The Official Newspaper for Foster County

Plane crash claims life of local pilot

At approximately 12:30 p.m. on Tuesday, Sept. 19, a fatal airplane crash occurred south of New Rockford, N.D.

According to Eddy County Sheriff Paul Lies, several witnesses traveling on Highway 281 reported seeing the plane crash into a cornfield west of the highway, and just a few yards north of the Eddy-Foster County border.

The plane was reportedly traveling west when it clipped the power lines east of Highway 281, said Lies, and ultimately went down in the cornfield immediately west of the highway about 6 miles south of New Rockford.

Lies said the airplane was a crop duster, and that its pilot, 63-year-old Lawrence Polries of Jamestown, N.D. died as a result of injuries suffered in the crash.

Polries, a native of Sykeston, N.D. and an agriculture pilot, had flown out of the Carrington Airport Tuesday morning, said Lies.

A press release from the North Dakota Highway Patrol states that Polries was spraying a sunflower field in a 2012 Air Tractor (AT502) when his tail fin made contact with an electrical wire.

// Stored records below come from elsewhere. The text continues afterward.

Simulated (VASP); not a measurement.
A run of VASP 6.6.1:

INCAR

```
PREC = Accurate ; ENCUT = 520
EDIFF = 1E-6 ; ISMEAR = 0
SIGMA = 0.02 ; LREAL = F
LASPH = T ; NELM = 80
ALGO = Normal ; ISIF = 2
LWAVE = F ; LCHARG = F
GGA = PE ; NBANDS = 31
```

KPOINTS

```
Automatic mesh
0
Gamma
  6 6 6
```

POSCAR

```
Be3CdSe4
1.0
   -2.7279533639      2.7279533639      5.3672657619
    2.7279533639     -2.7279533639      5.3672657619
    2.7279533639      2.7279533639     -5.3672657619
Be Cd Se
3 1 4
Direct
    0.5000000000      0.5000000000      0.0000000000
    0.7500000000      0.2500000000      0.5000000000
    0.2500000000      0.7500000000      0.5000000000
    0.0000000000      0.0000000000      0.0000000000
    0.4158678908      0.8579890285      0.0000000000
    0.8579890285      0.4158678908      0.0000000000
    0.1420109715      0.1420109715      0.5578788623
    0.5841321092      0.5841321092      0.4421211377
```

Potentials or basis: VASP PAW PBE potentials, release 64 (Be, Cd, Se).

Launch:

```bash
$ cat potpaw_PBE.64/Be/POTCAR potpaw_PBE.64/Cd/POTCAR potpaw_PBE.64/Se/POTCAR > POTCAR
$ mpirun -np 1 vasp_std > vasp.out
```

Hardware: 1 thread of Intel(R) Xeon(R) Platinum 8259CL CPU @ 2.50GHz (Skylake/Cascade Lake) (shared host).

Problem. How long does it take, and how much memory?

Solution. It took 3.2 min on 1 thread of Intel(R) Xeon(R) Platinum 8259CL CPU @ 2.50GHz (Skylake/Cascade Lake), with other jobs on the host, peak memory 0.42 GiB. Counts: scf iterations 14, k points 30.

According to a representative of Northern Plains Electric Cooperative, the plane is presumed to have crashed into a WAPA (Western Area Power Administration) transmission line, resulting in power outages at multiple substations in Carrington and the surrounding area.

The outages lasted between 30 and 90 minutes before all power had been restored.

Sheriff Lies said his office is in contact with the Federal Aviation Administration (FAA) and the National Transportation Safety Board (NTSB), who will conduct an investigation

into the crash.

Other agencies involved include the Eddy County Sheriff's Office, Foster County Sheriff's Office, New Rockford Ambulance, New Rockford Fire Department and the Carrington

Fire Department.

Polries had operated his agricultural spraying business, Larry's Aerial Spray Service, out of Carrington for more than two decades. The Mass of Christian Burial for Polries was held at 10 a.m. on Saturday, Sept. 23 in St. Elizabeth's Catholic Church, Sykeston.